NEW YORK — Recently released economic data show that apparel manufacturing employment in this city has plummeted 19.9 percent over the past year, greatly outpacing the citywide job loss rate of 1.7 percent.
According to the New York State Department of Labor, at the end of March, the city’s apparel-manufacturing payroll stood at 33,100, down from 41,300 a year earlier. That’s well off from the 48,600 workers employed by the industry in August 2001, before the Sept. 11 terrorist attacks.
Nationwide, apparel employment for the year ended March was off 4.7 percent, according to the U.S. Department of Labor. As reported, in April, the industry payroll fell to 495,000 — the first time it’s been below the half-million mark.
The city industry’s rate of decline also is sharper than the 15 percent rate of job loss seen in the 12-month period immediately following Sept. 11, 2001. That was a period of heavy job loss for Chinatown, largely because large swaths of the neighborhood were cordoned off for weeks after the attack, forcing as many as half the area’s garment contractors to shut their doors.
Through the Nineties, the rate of decline was typically in the mid-single-digit percentage ranges, and never exceeded 9 percent.
Barbara Randall, executive director of the Fashion Center Business Improvement District, said what’s particularly striking about the recent acceleration in the rate of decline is that “it didn’t seem there was any one thing that provoked a sudden sharp drop.”

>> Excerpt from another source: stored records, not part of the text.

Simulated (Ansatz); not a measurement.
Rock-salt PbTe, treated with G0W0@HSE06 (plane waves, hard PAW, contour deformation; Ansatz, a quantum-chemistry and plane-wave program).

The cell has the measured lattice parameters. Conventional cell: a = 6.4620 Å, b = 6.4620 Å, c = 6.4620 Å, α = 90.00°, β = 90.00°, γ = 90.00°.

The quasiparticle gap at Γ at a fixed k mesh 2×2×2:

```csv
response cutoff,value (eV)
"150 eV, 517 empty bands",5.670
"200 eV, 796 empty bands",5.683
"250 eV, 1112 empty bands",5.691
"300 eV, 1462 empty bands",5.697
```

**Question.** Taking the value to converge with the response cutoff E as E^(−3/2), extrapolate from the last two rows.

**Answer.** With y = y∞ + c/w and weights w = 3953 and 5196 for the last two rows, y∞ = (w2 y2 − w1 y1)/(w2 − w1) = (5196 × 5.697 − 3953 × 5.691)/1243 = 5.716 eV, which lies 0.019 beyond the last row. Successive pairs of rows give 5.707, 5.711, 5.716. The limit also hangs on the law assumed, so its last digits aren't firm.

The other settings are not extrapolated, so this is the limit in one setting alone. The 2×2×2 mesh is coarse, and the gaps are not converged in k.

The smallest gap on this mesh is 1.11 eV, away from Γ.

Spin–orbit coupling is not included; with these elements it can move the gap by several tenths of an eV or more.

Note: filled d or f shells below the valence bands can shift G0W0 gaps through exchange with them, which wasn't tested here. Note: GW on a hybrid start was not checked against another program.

She blamed the weak city economy, which has prompted layoffs in many other industries, and global economic pressures that are driving manufacturing out of the U.S.
She said those forces seem all but unstoppable. That realization is one reason the FCBID has recommended that the city drop the special-zoning requirement that half the space in side-street Garment District buildings be set aside for manufacturing.
“That’s the direction the world is going,” she said. “For New York, what’s critical is that you keep the creative community, the design and sales aspects.”
Bruce Raynor, president of UNITE, contended that it is important for New York to retain manufacturing jobs if it wants to keep its role as a fashion center.
“If New York is to survive as the fashion capital of the world, it needs to be much more protective of the industry than it has,” he said. He said the “crisis” the manufacturing sector has been facing for some time has been exacerbated by the weak economy.
Teddy Lai, executive director of the Greater Blouse, Skirt and Undergarment Association, a Chinatown contractors’ group, said actual industry employment may not be as low as indicated by state statistics. “Some of them may not be recorded,” he said. “Some [workers] may be illegal.”
While he acknowledged that as many as one-third of the state’s garment factories have closed over the past few years, he contended that lately, Chinatown contractors have had a hard time recruiting as many workers as they have needed. That, he said, is because workers who were given training in English and other job skills, as a result of Federal relief funds for those affected by the Sept. 11 attacks, are now trying to get jobs outside the industry.
“A lot of the garment workers took advantage of that,” Lai said.
While city apparel manufacturing saw the biggest percentage drop in employment for the year ended March 31, it was by no means the only sector to experience declines. Department store employment was off 10.4 percent to 16,300, though the overall retail sector saw its payroll rise 0.3 percent to 262,400.
Other big losers were the hard-hit telecommunications sector, which saw its workforce fall 19.5 percent to 27,300, and the motion picture and video industries, which saw employment fall 18.7 percent to 29,100.
The city apparel-manufacturing workforce has been in decline for decades, but the rate of decline has accelerated sharply over the past two years. In March 1993, the industry payroll stood at 80,500.
Statewide, apparel-manufacturing employment was off 15.7 percent to 39,800.
The total city payroll stood at 3.5 million, while total state employment was 8.3 million, off 0.8 percent.